Biden unveils $4.9B in big-ticket infrastructure grants

President Joe Biden (C) visits the John A. Blatnik Memorial Bridge in Superior, Wisconsin on Thursday, along with Wisconsin Gov. Tony Evers and Minnesota Gov. Tim Walz and other officials.

President Joe Biden (C) visits the John A. Blatnik Memorial Bridge in Superior, Wisconsin on Thursday, along with Wisconsin Gov. Tony Evers and Minnesota Gov. Tim Walz and other officials. Saul Loeb/AFP via Getty Images

 

Connecting state and local government leaders

Three dozen projects got the green light and millions of federal dollars. The president also used the announcement to bolster his reelection campaign.

An effort to replace an aging bridge connecting Minnesota and Wisconsin received $1 billion from the Biden administration Thursday, as federal transportation officials announced major grants to three dozen big-ticket infrastructure projects across the country.

Other major winning projects include the Cross Bronx Expressway in New York City, the replacement of an interstate bridge between Oregon and Washington state, the rehabilitation of I-70 across Missouri, the building of a new railroad bridge for Brightline trains in Florida and a massive expansion of on-dock rail loading at the Port of Long Beach, California.

California also got money to build a port to support offshore wind projects. California, Florida, Missouri, Oregon, Pennsylvania, Washington and Wisconsin received grants to improve truck parking. Washington, D.C., will use $34 million to improve safety and access to East Capitol Street by improving pedestrian facilities, bicycle lanes and bus stops. Several other states secured money to widen highways, particularly in mountainous terrain.

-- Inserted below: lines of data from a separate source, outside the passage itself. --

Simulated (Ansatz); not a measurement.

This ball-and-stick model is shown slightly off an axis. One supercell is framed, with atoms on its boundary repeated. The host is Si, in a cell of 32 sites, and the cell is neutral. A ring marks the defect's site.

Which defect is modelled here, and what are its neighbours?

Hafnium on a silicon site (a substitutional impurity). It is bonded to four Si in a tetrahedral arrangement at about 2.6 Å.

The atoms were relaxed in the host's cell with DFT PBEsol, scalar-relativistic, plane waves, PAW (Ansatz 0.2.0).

The president punctuated the news with a return visit to Superior, Wisconsin, where the John A. Blatnik Memorial Bridge connects to Duluth, Minnesota. Biden visited the 60-year-old bridge in March 2022, on the day after his State of the Union speech, to emphasize the importance of the infrastructure law he signed in the first year of his term. The bridge carries 33,000 vehicles a day, but it is in such poor condition that officials said it would have to be shut down by 2030 if not replaced.

Biden appeared for a photo-op on the snowy shores of Lake Superior near a sign that says, “Project funded by President Joe Biden’s Bipartisan Infrastructure Law.”

“For decades, people talked about replacing this bridge, but it never got done until today,” Biden later told supporters at a nearby brewery. “This investment is going to make a huge difference: less traffic, fewer car accidents, faster commutes to your jobs and schools, quicker response times from fire trucks and first responders when every minute counts. Goods are going to get shipped quicker and commerce will flow more freely.”

Biden said the project would lead to 10,000 construction jobs and called it an example of his administration investing in America.

With Biden running for reelection and Wisconsin a major swing state in the upcoming campaign, the Democratic president pitched the construction projects as having greater significance.

“This bridge is important, but the story we’re writing is much bigger than that,” he said. “When you see the shovels in the ground and the cranes in the sky and people hard at work on these projects, I hope you feel a renewed sense of pride: pride in your community, pride in what we can do, pride in America.”

Earlier, Transportation Secretary Pete Buttigieg told reporters that the projects announced Thursday would have major impacts.

“We are advancing projects so large, complex and ambitious that they could not get funded under the infrastructure programs that existed prior to the Biden administration,” he said. The grants, Buttigieg continued, “are helping build the cathedrals of American infrastructure: truly transformative projects that will change entire regions and our entire country for the better.”  

In all, administration officials handed out 37 awards totaling $4.9 billion through the Infra and Mega grant programs, some of the most prominent and flexible infrastructure grants that federal officials have control over.

As usual, the competition for the federal grants was crowded. The Transportation Department received 117 applications asking for $24.7 billion from the Mega grant program, and another 190 requesting $24.8 billion from the Infra program.

The Mega grants (formally known as National Infrastructure Project Assistance grants) are for major projects that are too big for traditional grant programs. Congress created them when it passed Biden’s signature infrastructure law in 2021. The Infra grants (formally called Infrastructure for Rebuilding America grants) are dedicated to freight and multimodal projects of national significance.

“Even with this historic funding, we were not able to say, ‘yes’ on the first round to a majority of the applicants because we just had so many applications,” Buttigieg said.

“Every project that did succeed is different in some way. But one thing that many of them have in common is that they brought together many benefits at once.”

“Safety is really the top one that we look at,” the former South Bend mayor added. “Many of the most compelling applications combined safety with other benefits including economic strength, job creation and climate benefits. Often there was a benefit in terms of equity because a rural area or a previously underserved area was finally getting the funding that it deserves to. We really see in these big projects, multiple overlapping benefits.”

Buttigieg said federal officials would debrief unsuccessful applicants to let them know how their applications could be stronger in future funding rounds.